The reasons for the development of Music for Hope’s aims and the continued need for the project have to do with the ongoing social conflict in El Salvador. The extreme social marginalisation of a significant proportion of the population (especially in the Bajo Lempa region) which was one of the key factors that led to the civil war, still hasn’t properly been addressed (if at all). But that fundamental issue has been made exponentially worse by the gang violence that’s become so endemic throughout the Central American region.
This is the contemporary context in which Music for Hope now operates, so its primary purpose has shifted from that of helping young people overcome the trauma of violence and dislocation – which was its original aim – to that of providing a safe, neutral space in the communities for children and young people to spend time together, learn new skills (through music), and draw them away from the culture of violence that’s so prominent in the region. If they’re involved in the music project, they won’t be involved in the gangs, and this considerably lessens the danger that they’ll be targeted by gang members themselves or by death squads.

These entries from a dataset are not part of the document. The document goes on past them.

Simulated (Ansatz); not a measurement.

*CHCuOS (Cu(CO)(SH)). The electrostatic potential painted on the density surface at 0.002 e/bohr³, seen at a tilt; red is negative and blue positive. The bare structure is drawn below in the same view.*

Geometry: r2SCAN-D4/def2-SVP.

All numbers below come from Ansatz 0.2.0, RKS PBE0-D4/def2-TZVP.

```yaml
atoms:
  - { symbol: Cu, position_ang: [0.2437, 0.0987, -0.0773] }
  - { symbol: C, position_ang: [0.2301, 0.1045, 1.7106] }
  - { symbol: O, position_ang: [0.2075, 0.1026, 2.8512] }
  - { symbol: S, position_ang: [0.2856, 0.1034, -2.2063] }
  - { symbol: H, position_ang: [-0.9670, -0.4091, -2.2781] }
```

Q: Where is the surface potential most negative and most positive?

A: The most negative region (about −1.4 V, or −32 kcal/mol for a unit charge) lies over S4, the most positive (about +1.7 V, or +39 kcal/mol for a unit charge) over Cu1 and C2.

The discipline of learning music, meanwhile, transfers onto broader aspects of their lives, and that’s true on both individual and communal levels. It teaches them perseverance (through practice), responsibility and respect for each other (attending classes on time, following instructions from the teacher and behaving in a way that’s conducive to learning), and leadership (passing on what they’ve learned to younger participants—effectively teaching—and being examples to follow in terms of the other skills that are intrinsic to the project).
At the communal level, these children and young people come together (in music groups and choirs) and learn to socialise in a healthy and safe environment. The discipline and leadership that they learn through music feeds into wider community activities, and many become active in youth groups and later, community leadership. The music teachers and the project foster what’s effectively a non-violent counterculture to the endemic culture of violence that’s so prevalent in the region.

As they progress, the young musicians are encouraged to participate in groups and form bands who, as they practice, form close friendships with each other and learn to support each other. The pedagogical goal (musically speaking) is to facilitate and support their formation so they can perform publicly for community, regional and even national events.

But there’s an outcome of the project that’s much further-reaching than this, and it’s the civic formation of young people in a culture that holds non-violence as a core-principle. The four music teachers for Music for Hope (who are local and themselves were trained by the project in its early years) don’t just teach classes and coach bands, but they also take on mentoring and even parental roles for the youngsters who participate in the project; they facilitate other non-musical activities that help nurture a sense of companionship as well as civic duty.
The games they play and activities they carry out strengthen the social bonds that are already forming as a result of the music practices, and the result is better music but also stronger cohesion, confidence, and ultimately, more stable lives for the boys, girls and young women and men who participate in the project.

There are currently four music teachers and one psychologist. Between them they cover approximately 12 different communities and teach approximately 150-250 youths a year (numbers vary from year to year depending on migration patterns and also the security situation which can affect whether these children and young people can travel between communities to go to music practice). The Salvadoran team is closely supported by a small team of volunteers in the UK and the solidarity that comes from donors in the UK, Catalunya and the wider world.